Kwarteng, 48, has served as the member of Parliament for Spelthorne, Surrey, since 2010 and has also held senior cabinet positions in government. He is likely to be best remembered for the financial chaos he unleashed during his 38 days as chancellor of the exchequer in 2022.
“Yesterday I informed my Association Chair of my decision …” he wrote on X. “It has been an honour to serve the residents of Spelthorne since 2010, and I shall continue to do so for the remainder of my time in Parliament.”
His post sparked a mixture of taunts and criticism from commentators and left-wing legislators, among them satirical congratulations for having managed to “wreck the economy” of a country in less than three weeks.
Who is Kwasi Kwarteng?
Kwarteng’s election to Parliament as a Conservative member for Spelthorne in the 2010 UK general election coincided with his party’s return to power after 13 years of Labour rule.
As then-Conservative Party leader David Cameron became prime minister in a Conservative-led coalition government with the Liberal Democrats, the London-born Kwarteng was just about to turn 35 and his future looked bright.

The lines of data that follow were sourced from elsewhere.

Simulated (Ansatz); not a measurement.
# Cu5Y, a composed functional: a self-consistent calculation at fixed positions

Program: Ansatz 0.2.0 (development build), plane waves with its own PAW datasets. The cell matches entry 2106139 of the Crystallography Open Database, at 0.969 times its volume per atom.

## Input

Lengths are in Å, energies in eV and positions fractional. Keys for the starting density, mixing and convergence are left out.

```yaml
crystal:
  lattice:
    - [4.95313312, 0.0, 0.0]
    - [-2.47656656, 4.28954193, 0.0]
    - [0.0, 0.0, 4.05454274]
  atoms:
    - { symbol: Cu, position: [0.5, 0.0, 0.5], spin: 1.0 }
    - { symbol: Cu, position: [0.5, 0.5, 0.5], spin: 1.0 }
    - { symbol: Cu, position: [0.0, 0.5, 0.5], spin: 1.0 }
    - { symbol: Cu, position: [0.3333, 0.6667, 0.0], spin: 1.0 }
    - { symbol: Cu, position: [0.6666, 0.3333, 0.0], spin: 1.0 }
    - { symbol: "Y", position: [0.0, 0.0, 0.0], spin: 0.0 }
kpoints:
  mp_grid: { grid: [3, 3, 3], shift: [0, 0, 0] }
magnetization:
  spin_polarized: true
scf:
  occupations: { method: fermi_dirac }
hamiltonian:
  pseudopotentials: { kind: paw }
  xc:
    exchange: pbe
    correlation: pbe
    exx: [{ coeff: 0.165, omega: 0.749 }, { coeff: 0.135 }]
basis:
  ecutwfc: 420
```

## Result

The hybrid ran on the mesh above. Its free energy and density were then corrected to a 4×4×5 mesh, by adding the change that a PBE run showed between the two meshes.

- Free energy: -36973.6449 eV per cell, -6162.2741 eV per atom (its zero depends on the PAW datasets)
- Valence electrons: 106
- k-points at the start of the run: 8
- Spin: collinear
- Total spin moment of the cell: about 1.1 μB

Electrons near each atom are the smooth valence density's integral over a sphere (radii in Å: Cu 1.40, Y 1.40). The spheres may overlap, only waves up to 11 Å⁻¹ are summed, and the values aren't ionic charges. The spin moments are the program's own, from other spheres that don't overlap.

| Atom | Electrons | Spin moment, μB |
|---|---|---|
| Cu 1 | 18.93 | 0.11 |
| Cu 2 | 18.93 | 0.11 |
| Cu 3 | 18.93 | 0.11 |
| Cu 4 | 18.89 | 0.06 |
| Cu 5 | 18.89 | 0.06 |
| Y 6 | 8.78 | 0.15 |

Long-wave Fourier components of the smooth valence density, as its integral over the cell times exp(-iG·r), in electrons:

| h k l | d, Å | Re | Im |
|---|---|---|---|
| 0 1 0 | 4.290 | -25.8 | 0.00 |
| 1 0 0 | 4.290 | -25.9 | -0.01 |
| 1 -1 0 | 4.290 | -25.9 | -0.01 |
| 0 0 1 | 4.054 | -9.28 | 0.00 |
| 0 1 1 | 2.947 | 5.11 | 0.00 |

But other than having been born to highly accomplished immigrant parents from Ghana – his father was an economist and his mother a barrister – Kwarteng arrived in the House of Commons at Westminster with a CV typical of many Conservative politicians.
Indeed, like many of those who have taken high positions in a Conservative government before him, he was educated at the elite private school, Eton College, which he attended on a scholarship, and then at the University of Cambridge. A year as a Kennedy Scholar at Harvard University followed, and then a return to Cambridge where he completed a PhD in economic history in 2000.
Ten years later, and following spells as a financial analyst in the City of London and as a columnist for the right-wing newspaper, The Telegraph, Kwarteng, who has been married to solicitor Harriet Edwards since 2019, was elected to one of the oldest legislatures in the world.
Why was his time as chancellor so short and controversial?
By the time he was picked to be chancellor by then-Prime Minister Liz Truss in September 2022, Kwarteng, the first Black Briton to occupy this lofty office of state, had cut his teeth in other ministerial roles. Under the previous prime minister, Boris Johnson, he was secretary of state for business, energy and industrial strategy.
However, his time at the helm of the nation’s finances took a disastrous turn when the free-market champion presented a mini-budget to Parliament, which included 45 billion pounds ($56.85bn) of unfunded tax cuts for the rich, sending the financial markets into a meltdown.
Tim Bale, politics professor at Queen Mary University London, recalled that Kwarteng’s plans “crashed the pound, put pension funds under pressure and sent interest rates shooting up, costing anyone with a mortgage far more than before and shredding the Conservatives’ reputation for economic competence”.
As a result, Truss, who had been part of the 2010 Conservative Party intake, sacked her chancellor just 38 days after first appointing him.
Kwarteng’s replacement as chancellor, Jeremy Hunt, reversed most of his predecessor’s mini-budget, but the damage to Truss’s reputation also proved politically fatal. The crisis prompted her to fall on her sword after just 44 days in office, making Truss the shortest-serving prime minister and Kwarteng one of the shortest-serving chancellors in British political history.
How have people reacted to his decision to step down as an MP?
Kwarteng, likely aware that his announcement on X would prompt many Britons to robustly remind him of his inglorious past as head of the UK Treasury, opted to disable the reply function on his post.
But that did not stop the pile-on elsewhere, with opposition politicians quick to recall Kwarteng’s time as chancellor in 2022.
Jess Phillips, a member of Parliament from the opposition Labour Party, was scathing.
“Kwasi Kwarteng made everyone’s mortgages rise, his tenure as chancellor a dangerous embarrassment,” she wrote on X.
Other Britons on social media were equally mocking, including author Otto English who posted on X: “Kwasi Kwarteng leaves a remarkable legacy. And I have every faith that his achievement will live on for decades to come. After all, not many people can claim to have wrecked the economy of a major economy in under three weeks.”
Is Kwarteng the only Conservative MP to announce he is quitting at the next election?
Far from it. Kwarteng, who, despite it all, remains widely admired for his high intellect, is just one of more than 50 Conservative parliamentarians who have decided to bail out at the next UK general election.
According to Professor Bale, recent opinion polls indicating that the opposition Labour Party will electorally wipe out the Conservatives, have made many of the party’s sitting legislators all too aware of “which way the wind appears to be blowing”.
“Many of them prefer to jump before they’re pushed by their voters – it’s easier on the ego and means they get a head-start in the post-Westminster job market, which is never as big as many assume,” said Bale.
He added, “Opposition in the UK political system is a pretty thankless task – you’ve virtually zero influence on policy and, until you look like winning again, even those journalists who used to take you out for lunch all the time lose interest in anything you have to say.”